WSJ article about Iridium's (not too hot) performance in Kosovo.

April 27, 1999

Iridium Phones Fail to Win Accolades
As They Are Tested in Kosovo Crisis

By HUGH POPE and QUENTIN HARDY
Staff Reporters of THE WALL STREET JOURNAL

MORINI, Albania -- Norwegian television reporter Erik Stephansen is on the
remote mountain frontier of Kosovo with some cutting-edge personal
technology in his hand: the new Iridium satellite telephone. Luckily for him,
there is no breaking news: He has had to dial a number on his Iridium unit five
times. When he finally gets through, the connection drops after three minutes.

"I wanted to talk to my daughter. She's 12 now, so at least she understands
when it cuts off," says Mr. Stephansen, circling round and pushing the hefty
mobile phone's baton-shaped antenna up and down. He reconnects on the
second attempt.

Journalists and aid workers, among Iridium's prime potential
customers, have swarmed into Albania for the Kosovo
refugee crisis, providing an ideal test run for the highly
touted system. But the $2,300 Iridium phones, billed as
allowing subscribers "to communicate virtually anywhere in
the world," are proving to be less than ideal. Many users
report trouble making connections and complain, as Iridium
concedes, that the phones rarely work inside buildings.

Iridium LLC is backed by a consortium of global
telecommunications companies that spent about $4 billion to
make the ideal use-it-anywhere phone. With investors
including Kyocera Corp. of Japan and Motorola Inc.,
Iridium, based in Washington, launched 66 low-orbit
satellites and spent $180 million in advertising before the
system's launch on Nov. 1.

Iridium says any problems with its global satellite-communication system are
due to improper use by customers, marketing glitches and financial problems.
But the troubles in the field come at an awkward time for the company.
Monday, it reported lower-than-expected first quarter revenue, a
wider-than-expected loss and fewer-than-predicted subscribers. And just last
Thursday, chief executive Edward Staiano quit amid a plunging stock price.
Iridium said it risked technical default with its lenders until it won an extension
on covenants related to $800 million in secured loans.

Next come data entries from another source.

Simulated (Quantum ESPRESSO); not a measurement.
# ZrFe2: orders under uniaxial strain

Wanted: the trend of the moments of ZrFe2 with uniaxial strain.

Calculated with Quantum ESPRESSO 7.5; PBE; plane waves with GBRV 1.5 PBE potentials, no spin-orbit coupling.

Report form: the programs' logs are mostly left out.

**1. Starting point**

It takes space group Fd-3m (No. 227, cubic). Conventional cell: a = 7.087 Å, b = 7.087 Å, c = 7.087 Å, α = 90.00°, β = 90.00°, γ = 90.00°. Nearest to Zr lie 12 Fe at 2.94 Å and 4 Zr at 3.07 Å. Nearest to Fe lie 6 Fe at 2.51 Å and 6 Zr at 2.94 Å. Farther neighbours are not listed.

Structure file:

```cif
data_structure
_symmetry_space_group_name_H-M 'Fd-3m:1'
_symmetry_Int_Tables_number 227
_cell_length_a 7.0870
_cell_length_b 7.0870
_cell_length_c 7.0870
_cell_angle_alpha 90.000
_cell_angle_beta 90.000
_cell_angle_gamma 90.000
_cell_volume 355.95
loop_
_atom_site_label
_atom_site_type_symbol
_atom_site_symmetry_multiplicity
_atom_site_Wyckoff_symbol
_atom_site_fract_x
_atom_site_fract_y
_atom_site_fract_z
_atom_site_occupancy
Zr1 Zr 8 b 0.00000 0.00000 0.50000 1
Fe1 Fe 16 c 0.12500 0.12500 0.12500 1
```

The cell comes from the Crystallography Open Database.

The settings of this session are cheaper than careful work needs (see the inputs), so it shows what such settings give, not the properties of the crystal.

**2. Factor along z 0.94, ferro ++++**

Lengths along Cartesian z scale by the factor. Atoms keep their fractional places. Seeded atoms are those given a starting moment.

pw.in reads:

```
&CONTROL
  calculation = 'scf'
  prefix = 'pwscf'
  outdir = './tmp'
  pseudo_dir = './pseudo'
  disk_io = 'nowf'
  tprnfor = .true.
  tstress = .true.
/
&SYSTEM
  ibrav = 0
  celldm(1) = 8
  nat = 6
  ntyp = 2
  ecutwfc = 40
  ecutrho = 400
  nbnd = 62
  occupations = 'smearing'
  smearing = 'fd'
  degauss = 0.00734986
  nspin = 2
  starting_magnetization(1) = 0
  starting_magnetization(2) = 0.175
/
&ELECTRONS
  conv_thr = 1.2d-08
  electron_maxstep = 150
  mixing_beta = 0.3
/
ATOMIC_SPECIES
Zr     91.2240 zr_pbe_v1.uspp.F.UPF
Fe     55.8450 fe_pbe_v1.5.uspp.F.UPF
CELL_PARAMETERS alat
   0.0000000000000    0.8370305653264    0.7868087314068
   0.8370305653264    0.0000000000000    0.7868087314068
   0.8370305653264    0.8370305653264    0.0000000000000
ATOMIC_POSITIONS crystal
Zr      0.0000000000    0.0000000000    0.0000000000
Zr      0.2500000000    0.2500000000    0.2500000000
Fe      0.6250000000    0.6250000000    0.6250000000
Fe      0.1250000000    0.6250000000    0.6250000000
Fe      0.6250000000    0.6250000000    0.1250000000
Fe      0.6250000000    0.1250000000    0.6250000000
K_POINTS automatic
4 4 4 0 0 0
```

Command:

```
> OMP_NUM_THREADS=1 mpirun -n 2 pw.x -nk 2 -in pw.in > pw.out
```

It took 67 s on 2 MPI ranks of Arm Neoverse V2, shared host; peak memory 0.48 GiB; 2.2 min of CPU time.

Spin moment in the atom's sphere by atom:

The company, for its part, says the phone has performed well in the crisis. It
says it has offered aid agencies in Kosovo free use of the phone to allow ethnic
Albanians expelled by Yugoslavia to contact their relatives. In one week this
month, Iridium adds, 12,000 calls were successfully completed from the
region around Kosovo.

What about the commercial customers in Albania conspicuously fiddling with,
and cursing at, their hand-held units? "It sounds like they haven't had any
training," says Michelle Lyle, an Iridium spokeswoman. "If people don't use it
properly, it won't work."

The inability to use the phones indoors or in cities has been a serious
shortcoming in the field. Even amid crises, many satellite-phone users prefer to
make their calls from offices or hotel rooms, not standing outdoors. During a
recent downpour, Tina Hager, an American-born photographer, tried
unsuccessfully to place an Iridium call on the steps of a hotel in Kukes, a small
town 10 miles from the Morini border crossing. "Once you do get through, it's
addictive," she said. "But it isn't as good as I hoped."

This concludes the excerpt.